I was recently trying to solve the following problem:
Let $G$ be a finite group. Let $S\subset G$ be a set containing exactly one element of each conjugacy class of $G$. Prove that $S$ generates $G$.
I had the idea to have a look at the binary (conjugacy) operation defined as follows: $$S\bullet S = \{s_1s_2s_1^{-1}\mid s_1,s_2\in S\}$$ and then construct the powers of this operation as $$ S^n = \{s_1s_2\dots s_{n-1} s_n s_{n-1}^{-1}\dots s_1^{-1}\mid s_1,s_2,\dots,s_n\in S\}.$$ I don't think this operation is the right tool to solve the original problem, but it led me to an interesting question:
Suppose for some $n$ it is $S\bullet S^{n} = S^{n}$. What restrictions do we have to impose on the group $G$ and/or on $S$ in order for $S^{n}=G$?
For example, if for all $s\in S^{n}$ the inverse $s^{-1}$ is in $S^{n}$, this means that for some element $g\in S^{n}$ the following equation has to hold $$gsg^{-1}=s^{-1}\implies gs = (gs)^{-1}$$ This means, that there exists an element of order 2 and thus the order of the group is even.
For some small-sized groups I have examined it worked, e.g. $S_3$ and the quaternion group.
The next step would then be to find the smallest $n$ for which $S^{n} = G$.
The answer to your question is that, if $S^n=S^{n+1}$, then $S^n=G$, with no additional assumption.
I'm going to assume that we have already answered the original question. (Somebody posted a proof earlier, but then deleted it because that didn't answer your question.) In particular, $\langle S\rangle =G$. Note that, since the group is finite, in fact every element of $G$ is a product of elements of $S$ (with no need to use inverses).

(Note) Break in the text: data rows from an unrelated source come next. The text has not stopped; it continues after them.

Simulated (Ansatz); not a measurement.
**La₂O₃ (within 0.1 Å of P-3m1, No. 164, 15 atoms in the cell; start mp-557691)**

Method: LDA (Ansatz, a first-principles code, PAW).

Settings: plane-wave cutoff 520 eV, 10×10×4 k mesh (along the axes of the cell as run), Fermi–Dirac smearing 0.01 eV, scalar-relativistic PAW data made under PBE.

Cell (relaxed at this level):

Since $G$ is finite, the sequence $(S,S^2,\ldots)$ must eventually stabilise. Let us call $T$ the set to which it stabilises. Now, elements of $T$ are obtained by taking an element $s$ of $S$, and conjugating by an element $t$ which is a product of elements of $S$. But we saw above that every element of $G$ is a product of elements of $S$, so $t$ can be any element of $G$, and $S$ covers all the conjugacy classes, so $T=G$.
Finally, it is obvious that if $S^n=S^{n+1}$, then $S^n=T$.
Note that this approach uses the answer to the original question, so it's not useful to answer that question, but it does answer your question.